Loyalty: giving or showing firm and constant support or allegiance to a person; being faithful, true-hearted, and devoted in love.


Often in my life, when people have described me, they say how loyal of human I am. For many years, that was a huge compliment. I was proud to be so loyal as true loyalty is rare. However, over time, I believe my loyalty has become a huge weakness. When people say that about me now, I want to cringe.

Over the years, in many circumstances and situations my loyalty has been tested. I have had to make a choice as we all do on numerous occasions. I have had to choose to be loyal or not, and to whom I was loyal. Many times, I have given my heart and many times it has been broken. I have found myself backed in corners because of my loyalty to those around me. Let’s be honest…most of the time I am loyal to others over being loyal to myself.

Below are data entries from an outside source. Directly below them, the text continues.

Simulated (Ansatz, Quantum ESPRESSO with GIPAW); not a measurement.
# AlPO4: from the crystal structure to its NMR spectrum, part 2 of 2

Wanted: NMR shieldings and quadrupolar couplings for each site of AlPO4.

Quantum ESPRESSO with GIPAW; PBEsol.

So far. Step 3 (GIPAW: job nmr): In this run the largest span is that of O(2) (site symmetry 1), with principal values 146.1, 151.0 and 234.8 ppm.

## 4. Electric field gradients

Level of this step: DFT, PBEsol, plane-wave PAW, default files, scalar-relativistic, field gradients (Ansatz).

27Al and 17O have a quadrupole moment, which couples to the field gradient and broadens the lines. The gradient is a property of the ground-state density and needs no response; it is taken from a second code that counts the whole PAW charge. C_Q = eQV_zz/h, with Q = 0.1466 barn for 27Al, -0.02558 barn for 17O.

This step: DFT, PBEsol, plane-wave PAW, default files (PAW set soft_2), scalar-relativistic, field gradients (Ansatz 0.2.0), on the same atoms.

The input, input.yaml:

In truth, loyalty has become my slavery. My loyalty to others had me bound at the hands and feet in the past and I am being freed of that in this time in my life.



When the loyalty is not returned, it feels as though I am being drug through gravel. In my hardest moments, the lack of mutual loyalty felt like the worst betrayal. Which, in reality it is not. Love and loyalty just mean and look differently to different humans. Sometimes, my expectations are different than someone else’s. Mine are not better or worse, they are just different. It is just how I am wired. If I trust you and I let you into my life, chances are…I’m going to be very loyal to you. I will have your back and defend you. It’s not always the best scenario as adults that are not just dealing with the playground bully.



I am not saying that loyalty is bad, and I will never stop being loyal to those I love. In fact, I think the greatest way you can love someone, is to be loyal to them. However I have learned some very hard truths.



Just because someone walks beside you, does not mean they have your back. Just because someone is in your circle, does not mean they have your best interest in mind. Just because someone knows your history, does not mean they want to protect your future. At 29 years old, I am learning what kindergartners are also learning…not everyone is my friend and while you should care about everyone, that it will not always be reciprocated.



That should not stop us from caring and loving others. The greatest call on our lives is to love others and I will never stop doing that. However, I can choose who I am loyal too.

I can surround myself with people that build me up instead of suck the life out of me. I can choose to be in two-sided relationships. I can choose to invest my time in people who genuinely support and love me in return. I can choose to invest in relationships with those that support, advocate, love, and believe in me. I can choose to associate with those that allow me to love them back.



Loyalty is a wonderful thing. It is a powerful thing. I’m proud to be a loyal person. However, there there is nothing about love that requires self-deprivation. After all, I cannot really love others if I don’t love myself.



So, I guess I am not ashamed to be a loyal person. I guess I am saying that I am willing to get hurt for someone and be loyal to them, but as I mature and grow older, I have become more wise in who I am loyal too. I am no longer bound by the chains of loyalty, but I am finding that being loyal to others means taking care of yourself too.



To love is to always risk having your heart broken, and that is a risk we are called to take…but that doesn’t mean that we have to break ourselves down in the process.